In London, the FTSE 100 was driven lower by a strengthening pound sterling which was weighing on the export-dependent island.
The FTSE is developing an upsloping H&S pattern, whose dynamics are misplaced optimism (in the actual event of a downside breakout), pushing the right shoulder highs. Notice the diminishing volume upon the right shoulder of the head, and then the rising volume at the head’s fall—in the opposite direction to the underlying uptrend. If that continues, we can expect the same spikes in volume upon a breakdown. The Rate of Change demonstrates negative divergence in momentum, as well.
The pound hit a three-year high on the view that the Bank of England would refrain from pulling out the negative rate weapon on improving wages which may drive inflation higher.

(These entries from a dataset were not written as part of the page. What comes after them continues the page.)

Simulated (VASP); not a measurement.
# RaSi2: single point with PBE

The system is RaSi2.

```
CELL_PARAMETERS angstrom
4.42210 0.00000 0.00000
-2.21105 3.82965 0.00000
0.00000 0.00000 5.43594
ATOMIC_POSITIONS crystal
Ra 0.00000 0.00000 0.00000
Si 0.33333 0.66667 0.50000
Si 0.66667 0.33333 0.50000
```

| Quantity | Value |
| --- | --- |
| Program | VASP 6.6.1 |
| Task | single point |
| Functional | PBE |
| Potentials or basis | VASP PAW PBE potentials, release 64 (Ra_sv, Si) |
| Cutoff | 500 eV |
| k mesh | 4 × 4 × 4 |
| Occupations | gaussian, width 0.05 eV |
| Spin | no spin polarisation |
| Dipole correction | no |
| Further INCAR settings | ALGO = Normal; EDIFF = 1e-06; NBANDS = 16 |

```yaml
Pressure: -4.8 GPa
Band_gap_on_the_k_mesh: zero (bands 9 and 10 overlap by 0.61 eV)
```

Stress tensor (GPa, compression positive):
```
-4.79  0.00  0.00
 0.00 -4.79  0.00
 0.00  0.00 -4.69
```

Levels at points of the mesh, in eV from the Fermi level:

Having completed a H&S double since 2018, sterling is headed to potentially complete an even larger double bottom since mid-2016.
As is often the case, much of the market moves in herd mentality, and different herds can have a different mentality, even, it seems, in a global market.
The recent selloff in bonds is considered positive for US equities, and was even declared so by the Fed boss himself. The Chairman of the Federal Reserve, Jerome Powell said yesterday that rising yields showed optimism.
In Asia the same rising Treasury yields put the high valuations of growth stocks under pressure. Japan’s Topix index fell 1.8%, brought down by technology shares. Trading in Hong Kong it was particularly rough, as tech, energy and consumer cyclicals fell hard after reports of higher taxes on trading revenue surfaced.
In US trading on Tuesday, the S&P 500 Index bounced back from a 1.8% sharp selloff on Monday after Powell's testimony to Congress calmed investors' concerns about the impact of inflation on growth, prompting a buying dip.
The NASDAQ, which primarily lists tech stocks, has been suffering the most recently. Rising yields are driving investor worries that tech share valuations might no longer be sustainable. However, after Powell reassured markets that the Fed was not considering pulling its support, most of a 3.5% plunge was erased.
Yields on the 10-year Treasury note recovered most of this loss.
The rebound suggests that yields are continuing on their ever steepening ascent, which is what shook investors out of their auto-pilot buying stupor.
Gold fell, even though the dollar weakened. The drop in the yellow metal supports the argument that after last year’s rally to new highs, investors have turned their attention to platinum as the new store of value.
The metal rose amid a continuation pattern, suggesting it will break out of its current rising channel to begin a steeper incline.
Bitcoin also rebounded back above $50,000.
The cryptocurrency recovered after reaching the bottom of a rising channel since its January low.
Oil rebounded from a selloff to a slight gain. WTI may be headed for a correction as markets believe an economic recovery is imminent, despite weak demand for oil products currently.